Is it too much to disconnect for an hour? Let the debate begin.
Yoga instructor Alice Van Ness was fired from her job teaching yoga to employees at Facebook's Menlo Park headquarters, after shooting a look "of utter disbelief" at a student who was typing on her phone in the middle of class, the San Francisco Chronicle reported Tuesday.
The instructor, who also teaches in Los Altos, Palo Alto and Milpitas, first wrote about the firing in Elephant Journal, a wellness site, on July 6, where the Chronicle picked it up.
"Maybe I'm a purist, maybe a little judgmental—I'm ok with that," Van Ness told Patch Tuesday afternoon. "I feel it's an important issue."
Since the Chronicle carried the story, it's blown up on the Internet. With items in Gawker, Patch's sister publication, the Huffington Post and beyond: "ABC, PBS, CNN," Van Ness said, ticking off the media calls. "It's gone international now, in the U.K."
The attention is nice, but Van Ness hopes it will spur some discussion about about the wisdom and appropriateness of using mobile devices in classes where de-stressing and mindfulness is the point.
Is technology creating a clash of goals? Van Ness thinks so.
"The majority of students need a place in their lives that is calm, otherwise they can't serve others in the rest of their lives," Van Ness said. "There's traffic, work, home, and maybe kids.
"Yoga may be the only place in their lives to tune into themselves."
In her post on Elephant Journal Van Ness said she'd asked the class to turn off phones, which they did. Halfway through the hour-long class, the student in question checked her phone and began typing as Van Ness was demonstrating the ardha chandrasna, the half moon pose. Van Ness said she stopped talking and looked at the student. She described it this way:
I said nothing, but I’m sure my face said it all. “Really? Your email is more important than understanding your body? It’s more important than taking time for you? It’s more important than everyone else here?”

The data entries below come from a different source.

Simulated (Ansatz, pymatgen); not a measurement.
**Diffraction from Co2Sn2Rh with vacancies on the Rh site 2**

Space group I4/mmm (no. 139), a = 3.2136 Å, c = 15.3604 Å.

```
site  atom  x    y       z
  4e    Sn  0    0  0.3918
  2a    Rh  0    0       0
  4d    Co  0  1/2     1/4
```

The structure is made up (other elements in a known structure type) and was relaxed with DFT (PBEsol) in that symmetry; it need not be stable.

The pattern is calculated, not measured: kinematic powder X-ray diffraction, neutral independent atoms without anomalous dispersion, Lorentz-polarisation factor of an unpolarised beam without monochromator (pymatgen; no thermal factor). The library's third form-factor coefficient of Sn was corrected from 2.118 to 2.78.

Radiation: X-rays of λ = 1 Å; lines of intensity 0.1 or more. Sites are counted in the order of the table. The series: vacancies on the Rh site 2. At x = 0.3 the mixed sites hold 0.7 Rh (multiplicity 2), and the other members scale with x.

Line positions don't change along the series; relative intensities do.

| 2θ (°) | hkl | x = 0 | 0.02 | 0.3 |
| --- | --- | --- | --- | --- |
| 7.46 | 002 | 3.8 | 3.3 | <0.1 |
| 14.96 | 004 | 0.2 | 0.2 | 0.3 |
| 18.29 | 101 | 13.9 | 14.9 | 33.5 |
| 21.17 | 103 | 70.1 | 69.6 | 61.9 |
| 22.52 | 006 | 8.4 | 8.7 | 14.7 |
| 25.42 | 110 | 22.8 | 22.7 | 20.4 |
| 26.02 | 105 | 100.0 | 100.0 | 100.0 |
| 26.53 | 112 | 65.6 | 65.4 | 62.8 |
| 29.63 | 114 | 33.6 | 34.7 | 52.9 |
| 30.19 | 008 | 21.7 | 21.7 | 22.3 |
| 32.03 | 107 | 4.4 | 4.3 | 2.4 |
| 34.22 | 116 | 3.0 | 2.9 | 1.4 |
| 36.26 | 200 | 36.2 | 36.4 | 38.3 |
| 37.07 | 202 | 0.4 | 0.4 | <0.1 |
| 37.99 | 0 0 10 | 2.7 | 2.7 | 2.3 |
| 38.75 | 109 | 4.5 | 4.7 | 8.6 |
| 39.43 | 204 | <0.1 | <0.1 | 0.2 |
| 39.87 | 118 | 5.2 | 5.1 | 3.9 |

Two weeks later, Van Ness reported in her post, she was fired.
The Chronicle reported that Van Ness' termination notice from the Plus One Health Management, the contractor that supplies yoga instructors to Facebook, said that the company was in the business of "providing great customer service." That meant that instuctors were to be flexible: "We prefer to say yes as whenever possible," the Chronicle article quoted. Plus One Health did not respond to the Chronicle's requests for comment.
Since then, she's gotten a couple slots at a new place, the Blue Iris yoga studio in Palo Alto that fill in some of what she's lost, and a query or two. She readily admits that as high-minded as her goals are for her students, the comments on her Facebook page are not 100 percent favorable, though most agree with her.
She also points out that it's not unusual to forbid mobile phones, even in a company setting. The workout space where she taught at Cisco in north San Jose posts signs asking users not to bring in their cell phones, she said.
Some yoga instructors in Los Altos and Los Altos Hills, long used to students who have demanding jobs and multiple responsibilities, shrugged.
"If they walk in the door, they're doing it right," said Pam Walatka, a , who teaches yoga for the Los Altos Hills recreation department to some very busy people. Why?
"Because it's a practice. You can't just learn yoga and have it. You get the goodness of yoga by doing it in a continued practice over and over."
Walatka's hierarchy is simple: 1) Yoga without interruption is better than yoga with interruption. 2) Yoga with interruption is better than no yoga at all.
"We have very successful people from Silicon Valley who come in with the pure intention of de-stressing and leave their smart phones behind," said Andi Bruno, who runs . But she knows that every day life can skew the best intentions.
One week, they had a woman in a restorative yoga class—which is intended to be healing and deeply inward-facing—and "this poor woman kept checking her text messages during the meditative section."
"We chose not to make a big deal over her bringing her smart phone into class, because we believe everyone is doing the best they can," Bruno said.
It doesn't happen regularly, she said. The studio offers to monitor clients' phones at the front desk for them if they want. And they ask people to move to the back of the class if they need to take their phones in.
Making people act a certain way never gets to the end goal, anyway, Bruno said.
"It's an invitation to let go, but people have to choose what to do."